This year’s Undergraduate Student Government budget has shown a relinquishing of the budget cuts that consumed almost every club during last year’s budget allocating.
Almost every club received a small increase in their funding, while some, like the Fine Arts Organization and the Japanese Student Organization, received double the amount of the previous year’s allocation.
There were, however, some notable exceptions to the increased funding. A number of religious organizations—Catholic Campus Club, Gospel Choir, Hillel, Orthodox Christian Fellowship, Intervarsity—all received a decreased amount in comparison to last year’s budget.
The political clubs also saw a change with the College Republicans shrinking from $15,070 in the 2011-2012 academic year to $8,384 for 2012-2013. Interestingly, they still received more than the College Democrat’s $7,500 budget.
Another development was the Lesbian, Gay, Bisexual, and Transsexual Alliance’s budget increase. In the drastic 2011-2012 budget cuts that consumed almost every club, aside from the Student Activities Board, the LGBTA dropped from $13,500 to $8,489.
According to the LGBTA’s secretary, Nolan Theodore, the club was “not able to function to our optimum level this year” due to the budget cuts and a speaker cap that has since been repealed.
Thomas Kirnbauer, the 2011-2012 USG treasurer, said that the reason for some of the decreases in funding was the fact that 15 clubs did not send in their budget applications, even when the deadline was extended. As a result, any club that wanted to apply for funding in the Spring could only receive 66 percent of the previous year’s budget.
“If a club doesn’t apply in Spring, then we don’t want to reward them when they apply later,” Kirnbauer said when explaining the law.
There is also the option of event grants, an opportunity for event funding that was provided after last year’s budget cuts. Of course, any organization that does not host events cannot apply for this extra funding.
Kirnbauer’s successor, Allen Abraham, said in an email that the process of applying for funding would be simplified when he takes over office.
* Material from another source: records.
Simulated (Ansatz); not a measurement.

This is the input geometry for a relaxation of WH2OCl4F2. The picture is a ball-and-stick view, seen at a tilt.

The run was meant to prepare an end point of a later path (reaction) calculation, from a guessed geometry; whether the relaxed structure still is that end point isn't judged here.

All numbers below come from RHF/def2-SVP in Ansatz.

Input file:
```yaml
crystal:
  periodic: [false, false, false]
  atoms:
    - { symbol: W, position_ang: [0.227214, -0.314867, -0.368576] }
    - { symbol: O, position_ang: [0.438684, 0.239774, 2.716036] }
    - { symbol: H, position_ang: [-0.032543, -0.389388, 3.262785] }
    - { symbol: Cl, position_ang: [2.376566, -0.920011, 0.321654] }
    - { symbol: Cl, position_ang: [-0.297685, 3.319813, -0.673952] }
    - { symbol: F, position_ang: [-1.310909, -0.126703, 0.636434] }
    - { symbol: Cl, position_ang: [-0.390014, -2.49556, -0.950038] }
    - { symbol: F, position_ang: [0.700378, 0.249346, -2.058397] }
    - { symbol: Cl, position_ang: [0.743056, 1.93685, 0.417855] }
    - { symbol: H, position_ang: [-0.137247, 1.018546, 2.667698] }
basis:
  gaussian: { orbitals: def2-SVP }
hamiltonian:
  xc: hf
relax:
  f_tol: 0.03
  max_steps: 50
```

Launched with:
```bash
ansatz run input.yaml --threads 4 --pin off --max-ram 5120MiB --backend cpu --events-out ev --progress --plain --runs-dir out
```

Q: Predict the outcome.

“By remedying certain problems with the budget I meant that I want to make the process fairer and simpler,” said Abraham. “I will talk with club leaders next year to see where they face difficulty and look into ways to simplify the process.”
Abraham also mentioned that it is not fair to say what clubs deserve the most revision and that the process of allocation depends on who is eligible and who actually applies.
One organization that has undergone much scrutiny is the Student Activities Board, a USG agency that is in charge of providing on-campus entertainment as well as organizing events like Roth Regatta and Wiz Khalifa concert.
In the last budget, SAB received $534,887, the largest allocation of funds to any club. There were rumors circulating that $100,000 of the SAB budget was not spent, but according to Kirnbauer “there was a huge misconception,” and the rumors were unsubstantiated.
He did mention, however, that SAB had a few issues with booking artists to come out to Stony Brook and perform.
“The biggest problem is definitely the athletics arena,” said Kirnbauer when describing the difficulties with booking talent. “We have to book a year in advance, we only get one day for prep and one day for pack-down. It’s hard to find big names to perform on specific dates.”
He also mentioned that SAB was a new organization within USG, so they were learning while on the job.
According to Kirnbauer, SAB will begin booking the Student Activities Center ballroom for every Thursday to provide a space for incoming performers. This will hopefully alleviate the problem of venue space and prevent awkwardly timed concerts, like last semester’s Sunday night Chiddy Bang concert.
With the academic year drawing to a close, we look forward, with hope, to a year full of activities and events hosted by Stony Brook’s clubs. Perhaps we will finally return to the glory days of Stony Brook’s concert series.